The European Commission decided two of its major tax subsidy cases on Wednesday, October 21, and the rulings could not have been worse for Starbucks and Fiat (FCAM) (h/t Chillin' Competition). These cases can be seen as a barometer of what is to come in the legally similar but much larger case of Apple, where potentially billions of euros could be at stake.
The gist of the three cases is that tax haven subsidiaries of each company (Starbucks (SBUX) in the Netherlands, Fiat in Luxembourg, and Apple in Ireland) were given advance tax rulings by each country that were so removed from economic reality as to constitute illegal subsidies (“state aid” in Euro-speak) under EU competition law. In the Commission's decision, it was emphasized that the artificially low tax bills created by the rulings gave them an unfair competitive advantage over competitors, especially small business (“small and medium-sized enterprises” or “SMEs” in Euro-terminology).
Since the alleged subsidies were not notified to the European Commission in advance as required by EU law, the Commission has ruled that Starbucks and Fiat have to repay the illegal aid to the granting countries, with interest. The decision states that each company will owe € 20-30 million in aid repayments.
Of course, both of these cases will be appealed to the European court system, all the way to the Court of Justice of the European Union (CJEU), the highest court in the EU. Tax haven shenanigans are built into the economic structure of both Luxembourg and the Netherlands, and the two countries will do everything they can to maintain the status quo. The Apple (AAPL) is much bigger, because it goes back all the way to 1991, and some estimates have put its tax savings at billions per year. If Apple loses, and I think it will, we can again be assured that the case will be appealed to the CJEU.

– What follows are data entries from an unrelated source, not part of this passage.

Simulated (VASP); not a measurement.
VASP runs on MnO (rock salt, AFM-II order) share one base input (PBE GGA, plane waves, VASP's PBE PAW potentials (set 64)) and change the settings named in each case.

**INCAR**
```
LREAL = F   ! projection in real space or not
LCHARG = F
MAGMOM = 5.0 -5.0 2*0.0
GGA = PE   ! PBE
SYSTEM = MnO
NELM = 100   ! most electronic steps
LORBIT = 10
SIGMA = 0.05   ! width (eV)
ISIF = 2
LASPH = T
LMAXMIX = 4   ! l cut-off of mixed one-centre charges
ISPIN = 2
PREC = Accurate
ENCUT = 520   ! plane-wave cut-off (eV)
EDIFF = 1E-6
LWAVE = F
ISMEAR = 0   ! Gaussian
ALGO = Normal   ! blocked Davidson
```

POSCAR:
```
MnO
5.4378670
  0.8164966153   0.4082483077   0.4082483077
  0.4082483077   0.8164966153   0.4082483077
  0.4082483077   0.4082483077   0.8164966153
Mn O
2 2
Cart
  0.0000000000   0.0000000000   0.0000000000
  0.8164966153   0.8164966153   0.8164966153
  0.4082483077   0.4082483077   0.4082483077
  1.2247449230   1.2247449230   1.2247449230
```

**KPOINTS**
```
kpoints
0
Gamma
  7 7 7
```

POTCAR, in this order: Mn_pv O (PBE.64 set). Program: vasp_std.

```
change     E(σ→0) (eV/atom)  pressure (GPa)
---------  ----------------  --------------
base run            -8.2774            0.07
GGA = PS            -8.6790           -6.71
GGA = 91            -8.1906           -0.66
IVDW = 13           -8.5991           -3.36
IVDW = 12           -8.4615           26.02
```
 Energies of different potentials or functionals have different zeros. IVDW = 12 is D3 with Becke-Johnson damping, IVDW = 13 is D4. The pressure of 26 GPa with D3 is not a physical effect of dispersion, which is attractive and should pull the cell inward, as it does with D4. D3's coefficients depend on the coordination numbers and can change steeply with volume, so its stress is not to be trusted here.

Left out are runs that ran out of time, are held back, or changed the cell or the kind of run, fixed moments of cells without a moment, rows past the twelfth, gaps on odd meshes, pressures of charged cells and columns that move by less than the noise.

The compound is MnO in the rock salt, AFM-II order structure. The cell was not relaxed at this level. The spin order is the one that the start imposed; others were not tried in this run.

If the Commission makes these decisions stand up on appeal, it will dramatically change the shape of tax havens in Europe (including Switzerland, which the EU holds as being subject to the state aid rules through its free trade agreement). It won't put them out of business, because the decisions pertain to corporate income tax rather than personal income tax, but the amount of revenue lost on the corporate tax alone is a very big deal.